In Aachen, heat from sewage water is now being used to keep over 300 households warm during the winter. In the framework of the EU-GUGLE Smart Cities Initiative, an innovative district heating system based on sewage water heat recovery has been installed in the Northern district of the city. The system supplies the area and their inhabitants with approximately 800,000 kWh of low-emission heat each year.
Since the early 1990s, Aachen’s energy provider STAWAG has always been at the forefront of innovation for integrating renewable energy sources in the city’s electricity mix. STAWAG installed the first solar façade back in 1991, and since then has developed the production of various renewable energy sources in the region, including biogas, wind and hydropower.
The idea of using waste heat from sewage water came when STAWAG experts realised that the temperature of the waste water in the canal throughout the year was between 12-15°C, and sometimes up to 20°C. In line with the city’s objectives in terms of renewable energy use, Aachen decided to tap the potential of sewage water and establish a local heating network to supply part of the EU-GUGLE pilot buildings in the Aachen North district.
To this end, a new energy plant with two 220kW brine-to-water heat pumps has been installed to capture the warmth of wastewater through a heat exchanger located in the canal, and to transfer it to different district areas via a local heat pump network. Of course, the process is operated as a closed-loop system, meaning that the dirty water never touches the clean water. To ensure process efficiency and sustainability, all the heat pumps are supplied with green electricity produced locally by STAWAG and the buildings are also equipped with exhaust air recovery systems.
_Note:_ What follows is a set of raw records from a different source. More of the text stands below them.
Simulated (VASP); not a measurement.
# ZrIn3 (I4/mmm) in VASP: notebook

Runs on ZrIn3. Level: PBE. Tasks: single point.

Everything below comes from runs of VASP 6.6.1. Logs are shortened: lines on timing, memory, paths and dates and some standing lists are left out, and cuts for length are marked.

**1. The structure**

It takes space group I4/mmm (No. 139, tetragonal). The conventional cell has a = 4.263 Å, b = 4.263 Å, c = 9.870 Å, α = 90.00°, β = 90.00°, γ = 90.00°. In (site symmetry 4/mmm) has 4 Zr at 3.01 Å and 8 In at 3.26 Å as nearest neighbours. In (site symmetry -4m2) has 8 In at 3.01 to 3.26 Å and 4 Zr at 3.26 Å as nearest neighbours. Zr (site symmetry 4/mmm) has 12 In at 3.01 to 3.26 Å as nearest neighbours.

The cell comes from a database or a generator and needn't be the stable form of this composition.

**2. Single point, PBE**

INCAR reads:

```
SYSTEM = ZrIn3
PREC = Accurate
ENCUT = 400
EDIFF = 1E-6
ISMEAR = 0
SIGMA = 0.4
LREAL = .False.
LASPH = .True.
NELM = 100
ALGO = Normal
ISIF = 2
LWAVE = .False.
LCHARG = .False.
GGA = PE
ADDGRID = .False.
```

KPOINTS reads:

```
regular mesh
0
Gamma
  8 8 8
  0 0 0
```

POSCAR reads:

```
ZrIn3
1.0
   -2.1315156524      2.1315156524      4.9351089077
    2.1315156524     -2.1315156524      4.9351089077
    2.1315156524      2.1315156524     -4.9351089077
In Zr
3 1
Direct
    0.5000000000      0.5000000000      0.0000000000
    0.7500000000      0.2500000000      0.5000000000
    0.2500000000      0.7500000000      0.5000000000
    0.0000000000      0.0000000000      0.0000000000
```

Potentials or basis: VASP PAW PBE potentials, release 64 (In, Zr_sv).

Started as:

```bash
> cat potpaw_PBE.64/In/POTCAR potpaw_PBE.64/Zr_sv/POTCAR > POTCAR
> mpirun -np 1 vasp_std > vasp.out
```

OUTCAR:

Different solutions have been implemented in the district to fully exploit the capacities of this new system. In one location, four building blocks have been equipped with their own energy substation and combine heat recovered from waste water with heat from the buildings’ exhaust air through 12kW air-to-water heat pumps. To ensure continuous supply of heat and hot water throughout the day, dedicated thermal energy storage systems have also been installed. At another building in the district, heat from the sewage water heat recovery system is complemented by a natural gas boiler, in the absence of energy storage capacities. In this same district, 19 other buildings use both heat from sewage water through the local heat pump system and heat from the district heating network supplied by the city’s cogeneration plant.
It has taken three years to set up the system, as work to install the heat exchanger in the canal was only possible during the night. The efficient operation is possible because of the good condition of the canal, and sufficient year-round availability of heat. “Sewage heat recovery is a sustainable and cost-efficient energy source for the future, with high potential for primary energy reduction” says Rosa Hemmers, Consultant and Owner of the SynergyKomm Agency for Sustainability and Innovation. In Aachen, the total cost of the investment amounts to €780,000 but will enable the city to save 264 tonnes of CO2 emissions each year, while diversifying STAWAG’s renewable energy mix.